Self-driving is a hot topic for deep vision applications. However, Vision-based urban driving is hard. Lots of methods for learning to drive have been proposed in the past several years. In this work, we focus on reproducing “Learning to drive from a world on rails” and trying to solve the drawbacks of the methods such as high pedestrian friction rate. We will also utilize the lidar(which is preinstalled on most cars with some self-driving capability) data to achieve better benchmark results.

Demo

Video Demo

Colab Demo

Colab Demo

Introduction

Our work is a continuation of Learning to drive from a world on rails which uses dynamic programming to learn an agent from past driving logs and then applies it to generate action values. This work is also very closely related to Learning by Cheating which uses a similar two-stage approach to tackle the learning problem. At the same time, we will compare our work with a few others that use a totally different approach such as ChauffeurNet: Learning to Drive by Imitating the Best and Synthesizing the Worst that learns to drive by synthesizing images to deal with the worst case scenario. In our work, we will try to solve the drawbacks of “Learning to drive from a world on rails” which doesn’t use the most accurate Lidar data and has a high pedestrian friction rate problem.

Technical Details

Overview

In order to acquire a autonomous drive agent, we divide the work into the following 3 steps:

  • Train a Kinematic forward model
  • Based on predefined reward values, compute Q values using Bellman Updates
  • With the supervision of precomputed Q values, generate the final model based policy

In terms of training data and evaluation, they are all sampled from the CARLA traffic simulator.

Simulator

In our work, we use the same traffic simulator(CARLA) as many other similar papers. CARLA has been developed from the ground up to support development, training, and validation of autonomous driving systems. In addition to open-source code and protocols, CARLA provides open digital assets (urban layouts, buildings, vehicles) that were created for this purpose and can be used freely. The simulation platform supports flexible specification of sensor suites, environmental conditions, full control of all static and dynamic actors, map generation, and much more.
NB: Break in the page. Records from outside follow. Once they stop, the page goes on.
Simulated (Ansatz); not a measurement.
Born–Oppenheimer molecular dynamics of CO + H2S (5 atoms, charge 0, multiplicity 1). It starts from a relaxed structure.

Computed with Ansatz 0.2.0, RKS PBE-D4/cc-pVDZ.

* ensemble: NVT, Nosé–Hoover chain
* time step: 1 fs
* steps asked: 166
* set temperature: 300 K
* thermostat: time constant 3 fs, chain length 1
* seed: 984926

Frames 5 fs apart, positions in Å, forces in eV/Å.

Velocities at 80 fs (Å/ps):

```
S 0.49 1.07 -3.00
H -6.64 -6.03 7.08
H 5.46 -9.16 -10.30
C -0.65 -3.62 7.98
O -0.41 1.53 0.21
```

Below are a few advantages that CARLA brings to us.

CARLA Simulator Instance Segmentation Different Lighting
Artificial neural network Artificial neural network Artificial neural network

Forward Kinematic Model

Artificial neural network

The goal of the forward model is to take as inputs the current ego-vehicle state as 2D location, orientation and speed and predict the next ego-vehicle state, orientation, and speed. In this work, a parameterized bicycle model is used as the structural prior. The basic parameters in a bicycle model are shown on the right.

The bicycle model is called the front wheel steering model, as the front wheel orientation can be controlled relative to the heading of the vehicle. Our target is to compute state [x, y, 𝜃, 𝛿], 𝜃 is heading angle, 𝛿 is steering angle. Our inputs are [𝑣, 𝜑], 𝑣 is velocity, 𝜑 is steering rate.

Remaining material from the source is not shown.